OK, Rod. We gets it — Nazis is bad. In Twilight Zone, we got it in Death’s Head Revisited and He’s Alive. Six years later, we’re still getting it. Not to diminish the Holocaust, but we’re just trying to have some fun here. After episodes in the pilot about a haunted painting and a crabby old woman, this is what we get? Just a little too real.
Richard Kiley is a former Nazi living in South America. At a museum, an Auschwitz survivor is looking at a painting of a crucifixion. He had a friend who died that way in one of the camps. He believes he recognizes Kiley as a guard from the camp. Kiley denies it to the old man — ironic because he had only ducked into the museum to evade Israeli agents. While there, he becomes entranced by a idyllic painting of a man in a rowboat. As he gazes at the painting, he imagines himself in that serene place. He is so captivated that at closing time, a guard must ask him to leave.
The next morning, even before the museum is open, he rushes back to see the painting. Again he gazes longingly at the painting.
That night, through the thin walls of his apartment, he talks to neighbor Gretchen. He tells her of the painting and his imaging being the man in the boat. That must have gotten her attention.
She knows his true identity. He tells her he believes he could have willed himself into the picture. She tells him he has neither soul nor conscience. Worst hooker ever.
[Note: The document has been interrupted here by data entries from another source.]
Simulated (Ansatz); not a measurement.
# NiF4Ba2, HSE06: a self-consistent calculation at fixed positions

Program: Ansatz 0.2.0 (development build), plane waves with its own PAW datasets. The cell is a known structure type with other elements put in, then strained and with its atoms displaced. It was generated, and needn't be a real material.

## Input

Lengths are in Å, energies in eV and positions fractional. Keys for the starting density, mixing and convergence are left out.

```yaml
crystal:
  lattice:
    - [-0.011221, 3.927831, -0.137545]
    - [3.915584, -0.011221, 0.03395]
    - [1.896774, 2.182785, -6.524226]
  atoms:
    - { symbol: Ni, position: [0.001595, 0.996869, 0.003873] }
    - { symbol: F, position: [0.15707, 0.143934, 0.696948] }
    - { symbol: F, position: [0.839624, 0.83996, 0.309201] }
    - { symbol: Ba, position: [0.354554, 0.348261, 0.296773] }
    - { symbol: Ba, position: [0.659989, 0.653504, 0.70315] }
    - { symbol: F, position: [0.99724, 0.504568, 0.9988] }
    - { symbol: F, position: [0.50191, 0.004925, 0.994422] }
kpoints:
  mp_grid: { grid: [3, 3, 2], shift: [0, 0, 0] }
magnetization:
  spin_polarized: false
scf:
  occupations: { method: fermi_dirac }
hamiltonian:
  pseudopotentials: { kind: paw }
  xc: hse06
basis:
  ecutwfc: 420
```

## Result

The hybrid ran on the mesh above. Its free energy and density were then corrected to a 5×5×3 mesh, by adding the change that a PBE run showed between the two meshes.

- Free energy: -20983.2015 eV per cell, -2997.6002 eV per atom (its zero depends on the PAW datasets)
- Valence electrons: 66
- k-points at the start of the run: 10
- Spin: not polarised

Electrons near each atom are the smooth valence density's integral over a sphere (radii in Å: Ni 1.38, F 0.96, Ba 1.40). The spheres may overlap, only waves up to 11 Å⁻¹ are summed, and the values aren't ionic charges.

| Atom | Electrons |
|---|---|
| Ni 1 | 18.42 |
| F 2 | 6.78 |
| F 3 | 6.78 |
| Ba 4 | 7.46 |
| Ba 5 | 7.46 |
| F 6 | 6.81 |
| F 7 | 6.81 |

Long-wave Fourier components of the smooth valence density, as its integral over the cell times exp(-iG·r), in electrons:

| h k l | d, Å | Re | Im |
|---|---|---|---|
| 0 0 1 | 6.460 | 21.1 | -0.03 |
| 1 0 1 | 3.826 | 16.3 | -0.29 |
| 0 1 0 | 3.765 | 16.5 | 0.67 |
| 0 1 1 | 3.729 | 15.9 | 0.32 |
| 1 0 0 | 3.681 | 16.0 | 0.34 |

He returns to the museum and sees the old man again. This time the old man accuses him of being a guard in the camp, and calls him by his true name. Kiley continues his denials, but after the old man leaves, he tries again to insert himself into the painting. For a few moments he actually succeeds, seeing himself in the picture, the surface rippling. The he is in the picture, feeling the water, able to look the other way, out of the picture and into the museum. .
After the museum closes, he goes to a bar where they are singing the Frito Bandito song. He coolly maintains his cover by drunkenly breaking into Deutshland uber Alles. Again, he crosses paths with the old man. He kills the old man then goes on the run.
The agents find him at a bus station and he takes off. After an escape sequence which features a few ill-advised freeze-frames, he sneaks back into the museum.
He kneels before the painting and begs God to put him into picture. In the dark gallery, he does not see that the painting of the lake is gone, having been replaced by the painting of the crucifixion. He gets his wish. D’oh!
The pilot had three solid episodes. An effort was even made to have the stories involve the paintings in the gallery, although the relevance in the 2nd story was a little thin. Whether the pilot sold the series, or if it was a done deal, it was a high point that Night Gallery would not achieve very often in its run.
- Not to be confused with Escape Clause.
- Rod Serling was a paratrooper in WWII.
- Richard Kiley was the park narrator in Jurassic Park. They spared no expense.